Sunday, 1 July 2007


Well, the mystery departure was actually to Amsterdam which Jenny and I had never been to before. So many people recommended it we thought we'd give it a try.

But although we both enjoyed ourselves, we didn't think it was that special. It just didn't live up to its hype as a super-cool, super-stylish city.

Some parts were very beautiful (mainly along the canals) but other parts were grotesque, especially the roads round Centraal Station - just long tourist strips of shabby hotels, tacky restaurants and souvenir shops.

Smoking was still rife in cafes and bars, something of a shock now it is so restricted in the UK and Ireland. There was little sign of any green consciousness, with few of the recycling bins common in other cities. The only exception was the huge bike usage, with hundreds parked in every street - we were practically knocked over every five minutes.

But the atmosphere was very relaxed and stress-free. Everywhere people were sitting outside cafes having leisurely meals and drinks and long rambling discussions. The quality of the food was high and we had some delicious vegetarian dishes. There were lots of astonishingly thin women, who would have been labelled anorexic in the UK - do they eat anything at all?

Amsterdam also has some excellent museums. The temporary Stedelijk Museum site had some amazing modern art and the Van Gogh Museum has loads of his masterpieces.

But what really moved me was the Anne Frank House and the secret annexe where she hid from the Nazis for two years before being betrayed and sent to her death in Belsen. Lots of visitors were in tears as they inspected the mementos of this horrific story and saw how courageously Anne had always kept her spirits up and looked forward to a brighter future.

What also impressed me was the Verzets (Resistance) Museum which explained how hundreds of thousands of ordinary Dutch people had resisted the Nazi occupation in any way they could. Some 300,000 went into hiding while others risked their lives and jobs and families to defend their way of life and defend those the Nazis were hunting down.

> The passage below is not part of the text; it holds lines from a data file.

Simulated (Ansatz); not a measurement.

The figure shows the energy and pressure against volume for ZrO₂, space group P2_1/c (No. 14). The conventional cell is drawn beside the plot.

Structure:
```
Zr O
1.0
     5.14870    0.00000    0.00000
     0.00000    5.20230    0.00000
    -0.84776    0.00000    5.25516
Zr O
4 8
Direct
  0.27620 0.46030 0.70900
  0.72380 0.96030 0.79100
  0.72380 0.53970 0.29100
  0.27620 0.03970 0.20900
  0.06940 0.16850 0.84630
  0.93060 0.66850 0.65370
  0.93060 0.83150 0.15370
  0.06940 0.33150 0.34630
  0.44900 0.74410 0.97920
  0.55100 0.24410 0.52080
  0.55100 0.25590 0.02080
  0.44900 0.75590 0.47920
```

So while Amsterdam had some spectacular highlights, that magic quality that other people rave about eluded us. We had a lot of fun but not enough to be going back.


Conortje said...

Should have gone to Milan instead :-)

Nick said...

Milan? You must be joking, Conor. Milan has nothing going for it at all. Just lots of traffic and congestion and nasty modern buildings slotted in between the beautiful old ones. Plus we were fined E50 on the train for not validating our ticket. Un' esperienza brutta.

Medbh said...

I've never been there, Nick, because all the people I know who've been there seem to go for the herbal refreshment. Mr. M and I don't smoke it, so there's no appeal.
The Anne Frank house might make it worth the visit. Most girls read that growing up and shudder. I saw that there were newly discovered photographs of her and additional papers.

Nick said...

Having tried a drug or two in my youth when they were just starting to be fashionable, and not getting much out of it, I'm not interested in that side of Amsterdam either. Nor the red light district, as I've moved to the rather hard-line position that prostitution does far more harm than good and should be entirely banned.

Gaye said...

Thank you for sharing your experiences in Amsterdam. I hope it was a nice break for you and Jenny. I would love to see especially Anne Frank museum. I cry too easily though, I'd probably just ball my eyes out and make everyone else quite worried that she was my great great auntie or some other relative.

Nick said...

I don't think you'd be out of place. I wouldn't be surprised if quite a lot of the visitors had relatives who died in the concentration camps or were otherwise crushed by the Nazis.

bye bye bellulah said...

Have had 2 short breaks in Amsterdam, firstly as a student in a Youth Hotel, more recently in one of the swishest places at a work conference. Got the same impression both time. It felt like a theme park for adults (not an 'adult' theme park).
I would definitely go back again because it was just such an easy place to be, and I don't drink much or smoke or do drugs.

Finally though, something you've said that I disagree with! ;)
'Prostitution should be banned'.

Wisewebwoman said...

Yes Nick, that would be my only desire in going there too, to see the A.F. museum. You made me smile, though, as my father was fond of the place and used to send me these tongue-in-cheek postcards about how astonishingly friendly these Amsterdam women were, he was always being invited into tea and the welcome lights were always an interesting red shade. My father was such a strait-laced kind of guy it made it all the funnier.

Conortje said...

I feel like I should stick up for the place now. The whole drugs and prostitution thing is really only for the toursists. The Dutch tend not to smoke pot themselves - or at least those that I know. It's just not a big deal. All you have to do though is walk two streets away from that and you can discover the real city. Amsterdam has an awful lot to offer, you just need to get off the beaten track to find it. The Anne Frank house is moving indeed but you can feel that spirit and history all over the town (and country) - or at least I can. Mind you I've had years to get to know the place not just a weekend:-)

Nick said...

Bell - I wouldn't have said a theme park, but definitely an easy place to be, as you say. Must explain my prostitution stance some time....

www - love your dad's description of the red light district. Didn't bother to go there as I lived in two RLDs when I was in London. But they tell me the transvestites look uncannily female.

Con - yes I suspected that was all tourist stuff. And yes I'm sure there are all sorts of hidden delights that only the locals know about and never get into the official guides.